I have worked with and around Management Information Systems (MIS) for my entire professional career. When I first started out in education, school data was restricted to a few individuals in the main office, in a single database, and management of it was considered a dark art. I am sure this is a common memory for anyone who has worked in education for over 10 years!
What I have seen change in the last decade is the proliferation of information required by technology solutions in schools, and the expectation that that information be available as a standard of purchase. As a solutions provider enabling education systems to synchronise school and student data from one platform to another, we at Groupcall uniquely see the value in this to both software vendors and educationalists.
I will skip over the obvious benefit of not needing to duplicate data between systems, vastly reducing staff effort as well as mitigating data integrity issues. Instead, let’s look at the tangible positive impacts on education delivery.
A nationwide study that Groupcall undertook last year showed that the intelligent collection, use and exchange of information between systems could save over 1,000 ‘man-years’ of effort each year within schools nationwide.

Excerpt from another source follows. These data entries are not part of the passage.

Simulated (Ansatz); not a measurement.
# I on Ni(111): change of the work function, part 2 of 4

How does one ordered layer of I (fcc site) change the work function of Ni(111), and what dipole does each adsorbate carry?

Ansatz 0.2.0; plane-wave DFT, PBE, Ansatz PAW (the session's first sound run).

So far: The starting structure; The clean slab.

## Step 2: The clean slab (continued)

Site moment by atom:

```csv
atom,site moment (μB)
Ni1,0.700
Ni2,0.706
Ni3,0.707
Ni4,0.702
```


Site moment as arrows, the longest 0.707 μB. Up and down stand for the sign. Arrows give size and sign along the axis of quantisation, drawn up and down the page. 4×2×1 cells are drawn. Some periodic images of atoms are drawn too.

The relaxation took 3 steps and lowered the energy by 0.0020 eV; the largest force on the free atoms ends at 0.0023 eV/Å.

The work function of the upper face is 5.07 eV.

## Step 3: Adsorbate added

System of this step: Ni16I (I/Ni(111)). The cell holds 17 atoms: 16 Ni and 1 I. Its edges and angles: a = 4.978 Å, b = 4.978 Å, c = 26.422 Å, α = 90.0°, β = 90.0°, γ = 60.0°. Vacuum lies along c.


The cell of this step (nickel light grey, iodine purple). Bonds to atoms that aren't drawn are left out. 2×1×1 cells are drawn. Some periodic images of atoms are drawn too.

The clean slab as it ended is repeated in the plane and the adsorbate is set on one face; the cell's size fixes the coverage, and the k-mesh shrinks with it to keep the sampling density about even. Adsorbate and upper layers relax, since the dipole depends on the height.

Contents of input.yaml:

Having access to timely, accurate and specific information is as important as any aspect of teaching and learning. It can inform on the most vital of decisions for an individual’s education right up to policy and strategic management within a school. These three key features are the core of your MIS data’s value:
Timely. Instant, or real-time, information is often touted as the utopia for school data, but used without context can hinder appropriate decision-making. The timely analysis and presentation of information gives such data tremendous value. Take for instance an isolated spate of poor behaviour by a student. Instant visualisation and intervention could lead to inappropriate actions being taken, such as isolation or exclusion. However, a timely analysis of the trends could show that the behaviour is limited to a single teaching session over a number of weeks. This coupled with a dip in performance,or even a lack of attendance at those sessions might lead to other enquiries. While this is a very basic example, it shows that immediate data and decisions made upon it is not always as useful as timely data.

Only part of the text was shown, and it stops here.